Annual Kendall Concert features 'Love and Lamentation in the 17th Century'
Love and Lamentation in the 17th Century, a program of classical music performed by Sally Sanford, soprano, and Catherine Liddell, lute and theorbo, will be presented at 8 p.m. March 25, in the Olin Arts Center Concert Hall, 75 Russell St. The program includes “Songs of Darkness” by John Dowland, “Toccata” by Alessandro Piccinini, “Lamento della Madonna” by Claudio Monteverdi and “Amante Felice” by Giovanni Stefani. The public is invited to attend the annual Edith C. and Raymond L. Kendall Concert, and admission is free.

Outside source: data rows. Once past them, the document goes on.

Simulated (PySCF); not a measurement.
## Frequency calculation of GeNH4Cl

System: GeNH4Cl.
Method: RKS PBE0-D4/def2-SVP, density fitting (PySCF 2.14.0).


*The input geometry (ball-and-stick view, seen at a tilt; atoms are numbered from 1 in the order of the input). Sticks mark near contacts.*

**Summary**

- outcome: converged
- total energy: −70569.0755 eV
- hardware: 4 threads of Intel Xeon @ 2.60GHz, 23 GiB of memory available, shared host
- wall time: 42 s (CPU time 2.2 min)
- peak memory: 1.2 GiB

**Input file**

Sanford and Liddell, who have performed together for nearly 20 years, founded the trio Ensemble Chanterelle, which specializes in 17th-century dramatic and virtuosic literature. They made their New York recital debut in 1984 with Ensemble Chanterelle as first-prize winners of the Concert Artists Guild International Award.
Liddell graduated from Sarah Lawrence College and holds the soloist diploma from the Schola Cantorum Basiliensis in Basel, Switzerland. A noted specialist in continuo accompaniments on the theorbo, Liddell’s most recent compact disc is “La Belle voilée” for Centaur Records. She has performed with Aston Magna, the Boston Camerata, the Smithsonian Chamber Players, Tafelmusik and the Handel and Hayden society, among others.
Sanford, one of the foremost American specialists in historical vocal styles and techniques, is equally at home in lieder and oratorio and has a repertoire ranging from the 12th century to the 20th century. A summa cum laude graduate of Yale University, where she studied literature and music, Sanford studied performance practice at Stanford University. She has recorded for Albany Records, Musical Heritage Society, Lyrachord and Harmonia Mundi Germany, among others.
Love and Lamentation in the 17th Century represents the seventh annual Kendall Concert, made possible by the Edith C. and the Raymond L. Kendall ’19 Endowment Fund and the Bates College Concert Series. The Kendall Fund was established by Edith C. Kendall and Raymond L. Kendall, retired professor of education and psychology at Bates.